“The Searchers,” a John Ford-John Wayne masterwork
In keeping with my passion for classic cinema, here is an article I wrote in advance of a special screening of the great John Ford-John Wayne Western, The Searchers. Early in my cinephile life I have to admit I was not familiar with this film except for reading references to it in various history books and seeing an occasional clip from it in documentaries. These teases definitely whet my appetite to see the movie, but growing up Omaha , Neb. offered limited opportunities at best to see classic films in theaters and I do believe The Searchers was unavailable for television screenings for a long while due to rights issues, or even if it was available it would have not have been shown in letterbox format, and thus the film’s impact would have been severely diluted. I seem to recall that a friend of mine, Gary Anderson, whom I worked for on a few occasions, first turned me onto the fact this was a film essential I absolutely had to see. If memory serves, Gary named his first born son Ethan after the character Wayne plays in the picture. I finally did see The Searchers in my 20s or 30s, and I was immediately struck by the sweep of its epic storytelling and the power of its uncompromising themes. I have seen it several times since, always finding it a richly rewarding experience, and like the best Ford films, always discovering ever deeper currents in the images and the performances, in the music and the settings. This article for The Reader (www.thereader.com) appeared in advance of a revival showing at the Indian Hills Theatre, which was one of the few remaining Cinerama theaters in the nation. Watching The Searchers on the big screen, from the balcony, has to rank as one of my all-time filmgoing experiences. As it turned out, it was one of the last films shown at the theater, which was torn down to make way for a parking lot.

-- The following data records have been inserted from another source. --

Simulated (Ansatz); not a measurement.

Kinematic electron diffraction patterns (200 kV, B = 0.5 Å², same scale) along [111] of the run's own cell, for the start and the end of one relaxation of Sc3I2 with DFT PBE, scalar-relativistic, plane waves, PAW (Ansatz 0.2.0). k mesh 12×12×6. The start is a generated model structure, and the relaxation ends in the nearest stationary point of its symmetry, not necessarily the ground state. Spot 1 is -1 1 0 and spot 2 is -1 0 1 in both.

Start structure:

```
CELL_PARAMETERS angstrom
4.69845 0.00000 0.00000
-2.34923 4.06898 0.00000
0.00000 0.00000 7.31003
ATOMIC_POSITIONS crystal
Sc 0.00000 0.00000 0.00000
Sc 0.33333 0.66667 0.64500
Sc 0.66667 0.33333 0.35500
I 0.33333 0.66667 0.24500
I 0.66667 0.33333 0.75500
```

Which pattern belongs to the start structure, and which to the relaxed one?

NOTE: This blog also contains my take on Ford’s and Wayne’s other late masterpiece, The Man Who Shot Liberty Valance, in a story I called, “Through a Lens Darkly.” I also have many other film entries on the blog, including pieces on such other classic films as Casablanca and It’s a Wonderful Life and on filmmakers as diverse as John Landis, Joan Micklin Silver, John Jost, and Alexander Payne.
“The Searchers,” a John Ford-John Wayne masterwork
©by Leo Adam Biga
Originally appeared in the New Horizons
Legendary Hollywood director John Ford, that great visual poet of American cinema, cut his teeth on two-reeler horse operas in the silent era. Bigger-than-life actor John Wayne, that symbol of virle patriotism, learned his craft toiling in cheap cowboy flicks. Ford helped give Wayne his on-screen start when he hired the charming young prop man as a bit player in his 1929 picture Salute.
By the early 1930s their careers were heading in opposite directions. Ford, already a top-flight director at Twentieth-Century Fox, achieved great acclaim outside Westerns while Wayne, who got a break starring in Raoul Walsh’s epic The Big Trail, discovered Hollywood fickleness when, after that pic failed, he was banished to quota-quickie shoot-em-ups.
The Duke despaired his second chance might never come. Then, in 1939, Ford instinctively cast Wayne as the Ringo Kid in Stagecoach, a landmark film artfully shot in Monument Valley and dynamically edited for peak dramatic effect. The smash hit proved the Western could be both a box office and aesthetic success and made Wayne a bankable screen presence.
In the post-war years Ford made a cycle of classic Westerns that ensured his status as the great populist interpreter of the American West while Wayne reigned as both a perennial superstar and American icon. When Ford consistently chose Wayne to embody the hero in his films, the men were forever linked in cinema history.

Long into their fabled collaboration, the pair teamed-up for The Searchers, a 1956 Warner Bros. wide-screen Technicolor Western far darker in tone than Stagecoach yet every bit as riveting. A favorite of film buffs, The Searchers displays Ford at the height of his creative powers and stars Wayne in one of his deepest performances.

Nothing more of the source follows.